Monday, March 12, 2012

Clean Living

Somewhere around the time the Steelers and Broncos were to play in the NFL Wild Card game this year I read a column by a couple of writers, one from each city. It was a comparison of the Christianity of Ben Roethlisberger and Tim Tebow.


Everyone knows about Tebow's showy brand of Christianity, with his prosthelyting reaching such a height that his very move to bended knee, despite it's commonality as well as similarity to Rodin sculptures, has become a verb tense of his name. Less known is that, post allegations of sexual assault in a bar, Roethlisberger has returned to his family's Christian roots and married a nice church girl.


I've been a Steelers fan as long as I can remember, so I like seeing Ben settle down. The partying and stupid things like riding a motorcylce without a helmet, legal though it is in the ever crazier commonwealth of my birth, were destructive behaviors that were bound to catch up with him at some point if he didn't change. I guess the assault allegations were the impetus.

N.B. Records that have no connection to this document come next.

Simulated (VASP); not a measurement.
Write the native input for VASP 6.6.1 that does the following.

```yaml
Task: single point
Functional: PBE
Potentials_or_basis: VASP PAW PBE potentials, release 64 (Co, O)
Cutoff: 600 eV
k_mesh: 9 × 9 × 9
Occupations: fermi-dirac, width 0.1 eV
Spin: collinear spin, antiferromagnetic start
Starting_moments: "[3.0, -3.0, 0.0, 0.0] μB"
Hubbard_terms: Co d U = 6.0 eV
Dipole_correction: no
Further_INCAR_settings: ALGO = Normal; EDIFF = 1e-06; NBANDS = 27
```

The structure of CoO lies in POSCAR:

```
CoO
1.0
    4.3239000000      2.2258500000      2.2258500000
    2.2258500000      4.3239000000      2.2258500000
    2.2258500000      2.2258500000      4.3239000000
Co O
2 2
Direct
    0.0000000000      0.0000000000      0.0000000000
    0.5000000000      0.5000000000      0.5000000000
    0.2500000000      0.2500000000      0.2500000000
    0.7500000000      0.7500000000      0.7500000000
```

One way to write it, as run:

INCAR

Still, I find it puzzling and troubling that so many people who engage in these sort of behaviors have to go through a church to stop. Instead of taking a look at themselves and what they're doing to reach an intelligent conclusion that it's not sustainable, they exchange the crutch of excesive consumption for the crutch of religious orthodoxy. Having a religious group, whatever its creed, tell you what to do isn't much better than being beholden to your impulses.



I'd much rather see Ben or anyone else with similar problems grow in the strength of himself, able to make decisions for himself that promote a longer, healthier life, beneficial to himself and others. Taking on someone else's creed isn't doing that. It's abdicating decisions for yourself.



Maybe Ben will take another step and learn that he can make decisions without consulting a higher power or institutional doctrine. Most don't because they associate non-religious thinking with the destructive behavior that they were engaged in. But it's not the non-religious thinking that was the problem. It was the lack of control.



I've been an atheist all my life. I've never had a problem with drugs or alcohol. I've never harrassed anyone. Well, harrangued for stupidity and such, but not sexually harrassed. I've been married nearly 20 years. I have two children who, so far, appear to be responsible and headed toward fruitful, happy lives. It's not necessary to have a religious doctrine to be a responsible person. I make the hard decisions in my life based on as reasoned a line of thinking as I can muster, independent of rules that have their origins 2000 years ago in an agrarian society that was afraid of a lot of things, like gay people and women.